Monthly Mind May 2012 - Missile Defense makes sense, but only with Russia!

Conference Chairman Wolfgang Ischinger

1983: Following the NATO double-track decision, NATO intends to react to the positioning of Soviet SS-20 missiles by setting up its own medium-range systems. Hundreds of thousands of people go out to protest in Bonn. Is an arms control agreement possible, limiting mid-range missiles on both sides? Decisions are taken to postpone the deployment of the new US nuclear missiles to gain more time. Later, the ultimate result was to be the "double zero solution": the zero deployment of US Pershing II missiles in return for the decommissioning of Soviet SS-20 missiles. A real Cold War arms control success story! In retrospect, the brief pause for reflection in 1983 was well worth it.



May 2012: NATO announces that the initial phase of the planned missile defense shield is to be declared ready for action at the NATO summit in Chicago. Although Russia had been invited, at the NATO summit in Lisbon, to co-operate with NATO in setting up a joint ballistic missile defense system (BMD), the alliance is now poised to proceed unilaterally - leaving Russia out in the cold. This time, no-one is demonstrating in Berlin. After all, the Cold War is history. And so hardly anyone has stood up to defend the two-track BMD strategy - setting up a NATO system while simultaneously pursuing the joint project with Russia.



And yet, today, too, there are good reasons for a brief pause, reasons quite similar to those of 1983. The decision to set up a missile defense system was a compromise right from the start, containing two equally important strategic elements: on the one hand, the alliance agreed to set up a missile defense system to better protect NATO territory against future ballistic threats. On the other hand, NATO invited Russia to co-operate as far as the planning and implementation of the BMD system was concerned. Yes to a missile defense system, but together with Russia. Security not against, but together with Russia. That was the idea - a politically very attractive idea: if it were possible to co-operate with Russia on this tricky strategic issue, it might be possible to also solve  other issues of dispute more readily. Russia would no longer be out in the cold, but could - finally - find its own place within European security structures.



Or to put it differently: under this missile defense shield it might finally be possible to realize Gorbachev's twenty-year-old dream of a "common European home".



But this home may yet remain a dream. Unlike at previous NATO summits, the Russian president will not even come to  Chicago. After all, what would be the point of attending this summit? There is now not just a serious risk of stagnation, but of a real setback in NATO-Russia relations: Russia has already declared its intention to suspend the most important disarmament treaty for over two decades, the "New START" agreement, should no progress be made on the project of joint BMD. There is even some talk in Moscow about possibly deploying new medium-range missiles in Kaliningrad and even about possible preventive strikes against future NATO BMD systems. This is rather reminiscent of 1983...
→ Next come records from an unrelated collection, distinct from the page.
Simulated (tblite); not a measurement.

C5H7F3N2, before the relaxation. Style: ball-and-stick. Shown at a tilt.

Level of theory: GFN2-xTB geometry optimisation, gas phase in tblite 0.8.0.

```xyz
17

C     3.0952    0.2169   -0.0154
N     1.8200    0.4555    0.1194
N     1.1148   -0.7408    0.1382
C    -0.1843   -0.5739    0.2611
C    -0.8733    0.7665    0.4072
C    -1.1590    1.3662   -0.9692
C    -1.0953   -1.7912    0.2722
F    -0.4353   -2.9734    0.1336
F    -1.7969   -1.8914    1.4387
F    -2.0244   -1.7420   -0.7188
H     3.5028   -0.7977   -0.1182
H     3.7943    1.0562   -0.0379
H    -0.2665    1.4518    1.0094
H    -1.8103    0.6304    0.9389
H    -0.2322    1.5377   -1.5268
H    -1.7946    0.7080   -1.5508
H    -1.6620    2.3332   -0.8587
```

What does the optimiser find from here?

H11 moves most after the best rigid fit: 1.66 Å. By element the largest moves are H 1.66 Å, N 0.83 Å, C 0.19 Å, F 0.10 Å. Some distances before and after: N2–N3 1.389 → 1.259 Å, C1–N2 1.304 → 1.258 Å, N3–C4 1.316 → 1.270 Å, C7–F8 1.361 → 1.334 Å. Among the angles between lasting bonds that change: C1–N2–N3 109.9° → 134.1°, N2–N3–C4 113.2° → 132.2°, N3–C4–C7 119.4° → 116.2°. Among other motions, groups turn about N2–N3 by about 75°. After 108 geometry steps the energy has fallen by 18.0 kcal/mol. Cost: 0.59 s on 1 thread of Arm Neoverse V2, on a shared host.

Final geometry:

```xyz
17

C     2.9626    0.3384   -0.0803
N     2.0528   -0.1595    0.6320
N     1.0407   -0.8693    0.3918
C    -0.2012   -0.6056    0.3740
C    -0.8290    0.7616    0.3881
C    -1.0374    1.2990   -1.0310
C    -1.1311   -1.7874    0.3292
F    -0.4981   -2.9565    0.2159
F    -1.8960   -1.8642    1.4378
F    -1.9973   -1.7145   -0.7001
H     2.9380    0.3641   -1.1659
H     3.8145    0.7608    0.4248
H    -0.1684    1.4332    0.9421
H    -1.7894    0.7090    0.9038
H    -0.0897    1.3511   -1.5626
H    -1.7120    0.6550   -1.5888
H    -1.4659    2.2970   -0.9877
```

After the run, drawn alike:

No doubt: Russia is a difficult partner. And yet we should take Russian concerns seriously, even if they seem irrational or stuck in the past. Given the enormous dimension of global and regional risks we face together, we need a new quality  of East-West co-operation and a new kind of mutual trust. We need to demilitarize the way we think about one another. And we need a Euro-Atlantic security community that is able to unite North America, Europe and Russia strategically. Is this not  the key strategic future task of NATO - overcoming the mistrust between Russia and the West once and for all? Instead, we are well on the way to promoting the kind of Cold War thinking which we thought we had put behind us years ago.



In Lisbon, the BMD project was widely seen as an auspicious beginning of a new era. And, as comments made by Medvedev and Putin show, Russia remains interested in working together with the West. Russia continues to co-operate on  Afghanistan. Since the Munich Security Conference back in February, concrete proposals for compromises on the BMD issue  have been on the table.



2012, the year of multiple elections, is not a good time to turn back the strategic clock. Obama himself confirmed this in public, albeit involuntarily, when his comment to Dimitry Medvedev about no longer having any room for maneuver before the US elections became public. But if we, his European allies, do not take great care now, it is possible that Obama may not have any room for maneuver after his possible re-election either.

 

It would therefore be wrong, in Chicago, to kick the project of joint missile defense shield into the long grass and to move forward on BMD without Russia instead. BMD as a game changer: yes. BMD as a game breaker: no thanks.

Treading water strategically is the best we can hope for at the Chicago summit. But stagnation must not turn into regression. It must be made clear, plainly and simply, that the door to a joint project with Russia remains open. This will then - hopefully - result in new room for maneuver in 2013. If this is the case, the joint missile defense system may yet become a reality, laying the foundation for a more extensive Euro-Atlantic security order.



In Chicago, do we really need a unilateral BMD decision by NATO? Is there any real urgency? What about a brief pause for thought - just like in 1983?

 

Wolfgang Ischinger was State Secretary of the German Foreign Office and Ambassador in Washington and London. He is now Chairman of the Munich Security Conference and an advisor to Allianz SE. A shortened version of this piece was published by the International Herald Tribune on 18 May 2012.